We all know that America’s greatest pastime is our good ole’ baseball, but some don’t realize that it’s also spreading across the world at a pretty rapid pace. In either case, baseball is growing and it doesn’t look like it’s going to stop or even slow down.
To be apart of the game – all of us – is as simple as joining a local league (it won’t take long until your search comes up with a league near you that you likely never even knew existed) or even more simple, and less labor intensive is to just go and watch your favorite team play be it the professional major leagues or the local Little League team. If you’re an American, baseball is your sport to enjoy as a birth right.
The History of Baseball: How It All Began!
Whether you’re a huge fan of the sport, or just a passerby on weekends, you likely know that baseball got its start big start in NY. However, not everyone knows that baseball’s earliest recorded mention was from a 1792 law book in Pittsfield Massachusetts, where playing the game anywhere within 80 yards of the town’s meeting hall was deemed unlawful. Guess it makes sense not to have balls flying around the mayor of Pittsfield head.

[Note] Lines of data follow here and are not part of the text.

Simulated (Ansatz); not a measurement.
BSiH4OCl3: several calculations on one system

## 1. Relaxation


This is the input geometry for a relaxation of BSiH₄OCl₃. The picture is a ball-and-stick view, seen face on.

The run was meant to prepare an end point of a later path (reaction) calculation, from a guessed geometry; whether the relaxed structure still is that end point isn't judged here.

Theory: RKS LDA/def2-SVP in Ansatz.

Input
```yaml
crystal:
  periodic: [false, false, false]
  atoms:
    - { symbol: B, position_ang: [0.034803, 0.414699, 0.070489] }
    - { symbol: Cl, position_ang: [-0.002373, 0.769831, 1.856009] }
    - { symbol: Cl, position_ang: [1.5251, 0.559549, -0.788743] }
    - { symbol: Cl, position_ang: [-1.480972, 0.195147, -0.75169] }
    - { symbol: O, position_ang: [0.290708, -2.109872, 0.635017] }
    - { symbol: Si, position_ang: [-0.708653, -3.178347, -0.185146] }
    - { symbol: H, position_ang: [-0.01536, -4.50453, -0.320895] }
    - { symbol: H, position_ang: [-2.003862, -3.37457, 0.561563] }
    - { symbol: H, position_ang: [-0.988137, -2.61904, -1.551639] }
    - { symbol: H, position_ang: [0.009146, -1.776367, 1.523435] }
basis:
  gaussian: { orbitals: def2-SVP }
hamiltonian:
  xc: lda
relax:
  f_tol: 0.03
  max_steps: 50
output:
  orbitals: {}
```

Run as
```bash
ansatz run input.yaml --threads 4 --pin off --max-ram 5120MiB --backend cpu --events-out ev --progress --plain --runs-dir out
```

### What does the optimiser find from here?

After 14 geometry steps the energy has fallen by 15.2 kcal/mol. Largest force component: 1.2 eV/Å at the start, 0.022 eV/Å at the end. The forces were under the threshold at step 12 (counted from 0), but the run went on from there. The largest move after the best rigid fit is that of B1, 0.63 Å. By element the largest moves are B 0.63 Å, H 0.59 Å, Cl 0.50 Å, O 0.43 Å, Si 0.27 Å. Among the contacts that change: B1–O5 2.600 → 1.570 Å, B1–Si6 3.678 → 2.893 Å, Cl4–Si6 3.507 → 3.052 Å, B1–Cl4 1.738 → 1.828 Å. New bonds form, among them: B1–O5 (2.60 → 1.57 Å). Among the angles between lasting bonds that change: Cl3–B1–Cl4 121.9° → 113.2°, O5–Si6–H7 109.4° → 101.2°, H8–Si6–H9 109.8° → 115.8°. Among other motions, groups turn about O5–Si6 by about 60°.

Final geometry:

Despite that early recorded history, Massachusetts doesn’t get to claim the first organized baseball club/team, but New York does get those bragging rights with the NY Knickerbockers being the first ball club to be organized. This club gave us the beginning of the rules that we are accustomed to playing by today. An important rule that we can all be thankful for is the “no soaking rule” which basically says that you can’t get a runner out by throwing the ball at him and whacking him with it.
Consequently, the NY Knickerbockers couldn’t win at their own game, and lost their first organized game against another NY team called the “The New York Nine”. Hoboken, NJ was the hosting city to this first game, and they are proud of it as when entering the city you come by signs that read: “Hoboken: Home of Baseball and Frank Sinatra”, or something like that.
It wasn’t long after that in 1857, sixteen NY ball clubs joined together to form baseball’s first organization which was aptly named the National Association of Base Ball Players (NABBP). The organization governed baseball, as well as set up championship games between the sports best teams of the season.
In fact, the NABBP was the 1st professional sports league at all, and was based around the N.Y. style of play, which differed from the Massachusetts style which was played in Boston and throughout much of New England, as well as the Philly, PA style called town ball.
The Civil War certainly helped the growth of the league, where membership grew to nearly one hundred clubs during 1865, and then up to four-hundred clubs as members by the year 1867. Club membership had spread as far West as San Francisco by this time as well; which was fairly impressive for a two year time period.
At this time, no players were openly compensated, and the organization was basically an amateur organization, however some players were secretly compensated. This was the way until 1869, when clubs who wished to pay their players were then free to, which declared them as a professional team.
By the end of 1869, twelve of the best baseball teams had gone on as professional teams; and by 1871, because of strife between professional and amateur baseball teams, a seperate organization called the National Association of Professional Base Ball Players was established, which led to the NABBP disbanding within a two year period.